What Does Bayonet Neill-Concelman Connector Mean?
The Bayonet Neill-Concelman Connector (BNC connector) is a type of coaxial RF (Radio frequency) electrical connector that is used in place of coaxial connectors.
A BNC connector connects various radio frequencies up to 3GHz and voltages under 500V DC and are used in electronic architectures such as audio, video and networking. BNC is also used in avionics and high grade analog communications test equipment due to its low-signal-loss architecture. Co-axial ethernet cabling is nearly always terminated with BNC connectors.

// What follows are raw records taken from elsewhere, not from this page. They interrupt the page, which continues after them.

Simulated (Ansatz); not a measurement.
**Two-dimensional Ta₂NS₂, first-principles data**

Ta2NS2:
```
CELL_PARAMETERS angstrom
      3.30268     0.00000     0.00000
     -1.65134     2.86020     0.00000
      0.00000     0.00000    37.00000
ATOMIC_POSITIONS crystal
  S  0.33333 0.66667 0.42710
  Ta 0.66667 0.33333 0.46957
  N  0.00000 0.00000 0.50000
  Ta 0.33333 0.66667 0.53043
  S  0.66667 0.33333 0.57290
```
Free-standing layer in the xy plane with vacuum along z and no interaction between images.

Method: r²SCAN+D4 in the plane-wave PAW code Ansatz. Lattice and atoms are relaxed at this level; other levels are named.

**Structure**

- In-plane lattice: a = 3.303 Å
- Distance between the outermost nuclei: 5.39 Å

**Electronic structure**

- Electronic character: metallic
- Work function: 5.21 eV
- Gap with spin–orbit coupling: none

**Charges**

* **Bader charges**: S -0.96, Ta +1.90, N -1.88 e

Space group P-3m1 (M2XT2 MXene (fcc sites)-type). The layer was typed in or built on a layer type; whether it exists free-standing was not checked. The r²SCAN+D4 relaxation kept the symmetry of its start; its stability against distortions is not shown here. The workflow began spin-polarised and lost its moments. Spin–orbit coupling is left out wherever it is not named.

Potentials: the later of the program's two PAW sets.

Techopedia Explains Bayonet Neill-Concelman Connector
The BNC connector got its name from its bayonet mount locking device and its inventors, Paul Neill of Bell Labs and Carl Concelman of Amphenol Corporation. Its close-fitting connection uses a mount comparable to a knife (bayonet) that is attached onto the end of a rifle.
The basis for the BNC connector occurred as a result of the work done by Octavio M. Salati of Hazeltine Electronics Corporation, who invented a connector for coaxial cables that reduced wave reflection/loss by connecting across the radial surface of the cable and not a terminated cross-section which suffers signal degradation through reflection at a flat cable end.
One of the benefits of the BNC connector is its close-fitting connection. The connection is locked by the BNC male connector that has a pin that fits into the main conducting wire. It is then secured in place with an external ring that turns to a locked position.
A BNC connector can be connected to various types of coaxial cables and typically uses voltages below 500 volts and frequencies below 3 GigaHertz.
The BNC connector is often used with thin Ethernet networks on network cards and cable interconnections that have a 10BASE-2 coaxial cable. It is also used for many types of signal connections like:
- Serial digital interface and analog signals
- High-tech video networks
- Amateur radio antenna connections
- Electronic test equipment
- Aviation electronics or avionics
The BNC connector is widely used in electronics although it is being superseded by the LEMO 00 mini-connector that handles higher densities. The HD-BNC connector and the DIN 1.0/2.3 also allow higher density in video broadcasting.
There is also a threaded version of the BNC connector called the threaded Neill-Concelman (TNC) connector. This connector allows higher frequencies than the BNC connector into the microwave bands.